Sixteen years ago, the so-called "subway vigilante's" case raised the standards of the justifiable homicide defense used by officers Edward McMellon, Kenneth Boss, Sean Carroll and Richard Murphy. The officers claim they shot at Diallo when they thought the victim, in the allegedly dimly-lit vestibule of his apartment building, was reaching for a weapon. Given their training and experience, the officers' lawyers argue, they reasonably feared that their lives were in danger and had to react. It was later revealed that Diallo was unarmed. Still, was the officers' reaction reasonable and therefore, justified?

When Goetz shot four black youths on a New York City subway train in 1984, he claimed he thought they were going to rob him. Goetz, a white man who had been mugged before, was tried amid protests and cries of racism. Like officers McMellon, Boss, Carroll and Murphy, Goetz's case pitted the perennial problems of racism, crime and public safety against one another.

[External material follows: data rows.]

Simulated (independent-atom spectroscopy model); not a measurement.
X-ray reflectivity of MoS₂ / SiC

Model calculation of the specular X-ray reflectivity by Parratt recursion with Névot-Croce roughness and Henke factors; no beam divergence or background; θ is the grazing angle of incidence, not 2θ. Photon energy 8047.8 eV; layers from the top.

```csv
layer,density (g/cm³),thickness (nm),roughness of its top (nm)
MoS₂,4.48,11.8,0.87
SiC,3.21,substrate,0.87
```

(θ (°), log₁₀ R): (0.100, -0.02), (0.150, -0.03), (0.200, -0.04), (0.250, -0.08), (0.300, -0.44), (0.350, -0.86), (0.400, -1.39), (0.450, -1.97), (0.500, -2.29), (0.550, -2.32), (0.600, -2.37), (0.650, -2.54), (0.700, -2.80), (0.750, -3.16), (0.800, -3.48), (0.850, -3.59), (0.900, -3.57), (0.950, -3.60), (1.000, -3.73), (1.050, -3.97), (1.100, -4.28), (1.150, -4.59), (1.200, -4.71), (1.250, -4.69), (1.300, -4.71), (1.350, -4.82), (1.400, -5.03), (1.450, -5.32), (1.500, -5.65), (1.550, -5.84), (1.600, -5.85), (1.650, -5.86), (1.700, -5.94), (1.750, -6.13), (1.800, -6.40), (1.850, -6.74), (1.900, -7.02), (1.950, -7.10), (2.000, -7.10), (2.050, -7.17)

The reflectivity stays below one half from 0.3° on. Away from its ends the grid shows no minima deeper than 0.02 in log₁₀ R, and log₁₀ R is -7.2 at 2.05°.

Before Goetz stood trial, a New York court dismissed the attempted murder charges because it found that Goetz believed his life was in danger when he shot the four youths. However, an appellate court overruled the lower court, saying that Goetz not only needed to believe he was in danger, but that his belief had to be reasonable. The court reinstated the charges and in doing so, created the law that anchors the defense of the four officers.

The court stated that attempted homicide was not justified just because Goetz, the individual, believed his life was in danger. The court invoked the elusive “reasonable person” standard, stating that a person’s belief that he or she is in danger must be reasonable under the circumstances.

In other words, the standard for what is reasonable is not based on individual belief, as the lower New York court believed. It is based on what most people would do in a given situation. Otherwise, the appellate court said, people would begin to set their own standards for justified killings and other violations of the law.

Courts often refer to, but don’t define, a reasonable person. A jury usually decides what is reasonable. Goetz’s jury found his actions to be reasonable under the circumstances and acquitted him. However, he still was convicted of illegal gun possession and sentenced to time in jail.

But Goetz was a civilian. The men who fired 41 bullets at Diallo were specially-trained police officers, part of the NYPD Street Crime Unit and a far cry from an armed vigilante. How will these defendants’ very different lives play out at trial?

According to the appellate court, a jury can consider certain experiences of the defendant in making its determination of reasonable. For the Goetz jury, this meant hearing about the defendant's 1981 subway mugging. For the jurors in Albany, the reasonable standard could mean something completely different. The officers' lawyers are asking jurors to put themselves in the place of the four armed, plainclothes New York City police officers who were looking for a rape suspect on dark, dangerous Bronx streets. That could be quite a stretch for citizens who have never been trained to fire a weapon, driven a police cruiser or walked the nightbeat in a New York City borough.

James B. Jacobs, Director of the New York University's Center for Research in Crime and Justice, said the jury in the Diallo trial will probably be asked, under an objective standard, to put themselves in the place of the four officers.

To this end, he said, the jury will likely hear evidence from both the prosecution and the defense about the officers’ past experiences in training and in the line of duty.

Jacobs said that while the prosecution will tell the jury that a reasonable officer uses force sparingly, the defense will say that even specially-trained, reasonable police officers are confronted with “split-second decisions" where they don’t have a lot of time to think.

While experts have yet to determine exactly why courts expect people to act reasonably when they think their life is in danger, juries have put the appellate court’s ruling into action, acquitting people like Goetz of attempted murder.

If the Albany jury does the same, it could further damage the already strained police and minority relations in New York City. Should they find the officers guilty of murdering Amadou Diallo, it could change the way police choose to use deadly force in protecting both their lives and those of the people of New York.